Obama's National Security Team

Obama's National Security Team

The New York Times, in previewing President-elect Obama's national security team, reports that several key members have more "hawkish" records than he does but that he selected them because they agreed with Obama about the need for a "rebalancing of America's national security portfolio":

When President-elect Barack Obama introduces his national security team on Monday, it will include two veteran cold warriors and a political rival whose records are all more hawkish than that of the new president who will face them in the White House Situation Room.

Yet all three of his choices -- Senator Hillary Rodham Clinton as the rival turned secretary of state; Gen. James L. Jones, the former NATO commander, as national security adviser, and Robert M. Gates, the current and future defense secretary -- were selected in large part because they have embraced a sweeping shift of resources in the national security arena.

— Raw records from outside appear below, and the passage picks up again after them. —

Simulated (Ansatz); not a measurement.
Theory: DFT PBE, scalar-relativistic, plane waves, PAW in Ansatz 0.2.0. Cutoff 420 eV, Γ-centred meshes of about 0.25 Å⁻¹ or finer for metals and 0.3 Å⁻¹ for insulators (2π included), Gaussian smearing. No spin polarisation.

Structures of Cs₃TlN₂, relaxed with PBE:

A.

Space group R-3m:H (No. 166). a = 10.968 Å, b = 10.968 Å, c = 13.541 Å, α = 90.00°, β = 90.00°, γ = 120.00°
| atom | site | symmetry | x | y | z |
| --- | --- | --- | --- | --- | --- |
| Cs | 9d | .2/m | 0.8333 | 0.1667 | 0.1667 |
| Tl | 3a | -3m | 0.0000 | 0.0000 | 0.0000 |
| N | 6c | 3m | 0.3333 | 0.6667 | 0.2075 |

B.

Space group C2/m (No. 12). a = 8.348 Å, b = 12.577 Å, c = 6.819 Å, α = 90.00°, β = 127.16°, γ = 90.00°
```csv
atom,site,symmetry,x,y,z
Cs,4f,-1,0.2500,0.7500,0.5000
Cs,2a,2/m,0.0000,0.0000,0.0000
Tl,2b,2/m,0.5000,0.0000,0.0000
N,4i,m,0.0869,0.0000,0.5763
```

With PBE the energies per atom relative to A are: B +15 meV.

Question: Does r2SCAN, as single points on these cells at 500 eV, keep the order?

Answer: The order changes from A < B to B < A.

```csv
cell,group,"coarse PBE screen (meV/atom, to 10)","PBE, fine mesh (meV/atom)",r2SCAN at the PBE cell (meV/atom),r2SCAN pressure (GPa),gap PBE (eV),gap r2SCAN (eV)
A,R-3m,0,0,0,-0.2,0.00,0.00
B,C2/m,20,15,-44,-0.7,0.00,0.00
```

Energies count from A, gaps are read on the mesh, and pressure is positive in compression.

The shift, which would come partly out of the military's huge budget, would create a greatly expanded corps of diplomats and aid workers that, in the vision of the incoming Obama administration, would be engaged in projects around the world aimed at preventing conflicts and rebuilding failed states.

Whether they can make the change -- one that Mr. Obama started talking about in the summer of 2007, when his candidacy was a long shot at best -- "will be the great foreign policy experiment of the Obama presidency," one of his senior advisers said recently.

Click through a slideshow of Obama's national security team, set to be announced on Monday morning:

The Associated Press reported that Obama planned to name six "experienced hands" to fill top posts in the administration at a news conference in Chicago on Monday morning:

His selections include longtime advisers and political foes alike, most notably Democratic primary rival Hillary Rodham Clinton as secretary of state and President Bush's defense secretary, Robert Gates, staying in his current post. The two were among six who Obama planned to announce at a news conference in Chicago, Democratic officials said.

The officials said Obama also planned to name Washington lawyer Eric Holder as attorney general and Arizona Gov. Janet Napolitano as homeland security secretary. He also planned to announce two senior foreign policy positions outside the Cabinet: campaign foreign policy adviser Susan Rice as U.N. ambassador and retired Marine Gen. James L. Jones as national security adviser.

And the Wall Street Journal reports that Obama has already named more than a third of his cabinet but that he is taking longer to fill top intelligence posts:

Mr. Obama appears to be having a harder time filling his top intelligence posts, a harbinger of the tough choices facing the president-elect as he considers whether to retain the Bush administration's controversial interrogation and surveillance policies.

Several officials close to the transition process said retired Navy Adm. Dennis Blair was the front-runner to be the director of national intelligence, though they cautioned that the decision hadn't been finalized and probably wouldn't be announced Monday. The officials said that Mr. Obama was impressed by Adm. Blair's reputation as a strong manager.

The officials said the Obama team is still evaluating candidates to run the Central Intelligence Agency. The campaign had planned to tap 25-year CIA veteran John Brennan to run the agency, but he took himself out of the running late last week after liberal elements of the Democratic Party revolted.